This function sends notification on start of spark expectations project

Source code in spark_expectations/notifications/push/spark_expectations_notify.py
def notify_on_start(self) -> None:
    """
    This function sends notification on start of spark expectations project
    Returns: None

    """

    _notification_message = (
        "Spark expectations job has started \n\n"
        f"table_name: {self._context.get_table_name}\n"
        f"run_id: {self._context.get_run_id}\n"
        f"run_date: {self._context.get_run_date}"
    )

    _notification_hook.send_notification(
        _context=self._context,
        _config_args={
            "message": _notification_message,
        },
    )

notify_on_start_completion_failure(_on_start: Any, _on_completion: Any, _on_failure: Any) -> Any

This function orchestrate notification

Parameters:

Name Type Description Default
_on_start Any

function to send notification on start of spark expectations

required
_on_completion Any

function to send notification on completion of spark expectations

required
_on_failure Any

function to send notification on failure

required
Source code in spark_expectations/notifications/push/spark_expectations_notify.py
def notify_on_start_completion_failure(
    self, _on_start: Any, _on_completion: Any, _on_failure: Any
) -> Any:
    """
    This function orchestrate notification
    Args:
        _on_start: function to send notification on start of spark expectations
        _on_completion: function to send notification on completion of spark expectations
        _on_failure: function to send notification on failure

    Returns: decorated notification function

    """

    def decorator(func: Any) -> Any:
        def wrapper(*args: List, **kwargs: Dict) -> DataFrame:
            if self._context.get_notification_on_start is True:
                _on_start()
            try:
                # self._context.set_dq_start_time()
                result = func(*args, **kwargs)
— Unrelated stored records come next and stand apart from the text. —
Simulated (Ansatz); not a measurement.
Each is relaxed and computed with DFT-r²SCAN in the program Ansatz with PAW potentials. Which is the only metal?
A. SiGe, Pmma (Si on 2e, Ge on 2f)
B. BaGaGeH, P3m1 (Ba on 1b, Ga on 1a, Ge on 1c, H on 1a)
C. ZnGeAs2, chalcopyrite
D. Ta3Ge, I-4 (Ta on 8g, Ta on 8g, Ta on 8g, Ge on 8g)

                if self._context.get_notification_on_completion is True:
                    _on_completion()
                # self._context.set_dq_end_time()

            except Exception as e:
                # self._context.set_dq_run_status("Failed")
                if self._context.get_notification_on_fail is True:
                    _on_failure(e)
                # self._context.set_dq_end_time()
                raise SparkExpectationsMiscException(e)
            return result

        return wrapper

    return decorator

notify_rules_exceeds_threshold(rules: dict) -> None

This functions identifies error drop percentage for rules which exceeds above set threshold

Parameters:

Name Type Description Default
rules dict

lsit of rules which set to do data quality checks

required

Returns:

Type Description
None

None

Source code in spark_expectations/notifications/push/spark_expectations_notify.py
def notify_rules_exceeds_threshold(self, rules: dict) -> None:
    """
    This functions identifies error drop percentage for rules which exceeds above set threshold
    Args:
        rules: lsit of rules which set to do data quality checks
    Returns:
        None

    """
    try:
        rules_failed_row_count: Dict[str, int] = {}
        notification_body = ""
        if self._context.get_summarised_row_dq_res is None:
            return None

        rules_failed_row_count = {
            itr["rule"]: int(itr["failed_row_count"])
            for itr in self._context.get_summarised_row_dq_res
        }

        for rule in rules[f"{self._context.get_row_dq_rule_type_name}_rules"]:
            if not rule["enable_error_drop_alert"]:
                continue

            rule_name = rule["rule"]
            rule_action = rule["action_if_failed"]
            failed_row_count = int(rules_failed_row_count[rule_name])

            if failed_row_count is not None and failed_row_count > 0:
                set_error_drop_threshold = int(rule["error_drop_threshold"])
                error_drop_percentage = round(
                    (failed_row_count / self._context.get_input_count) * 100, 2
                )

                if error_drop_percentage >= set_error_drop_threshold:
                    notification_body = (
                        notification_body
                        + self.construct_message_for_each_rules(
                            rule_name=rule_name,
                            failed_row_count=failed_row_count,
                            error_drop_percentage=error_drop_percentage,
                            set_error_drop_threshold=set_error_drop_threshold,
                            action=rule_action,
                        )
                    )
            if notification_body != "":
                self.notify_on_exceeds_of_error_threshold_each_rules(
                    notification_body
                )

    except Exception as e:
        raise SparkExpectationsMiscException(
            f"An error occurred while sending notification when the error threshold is breached: {e}"
        )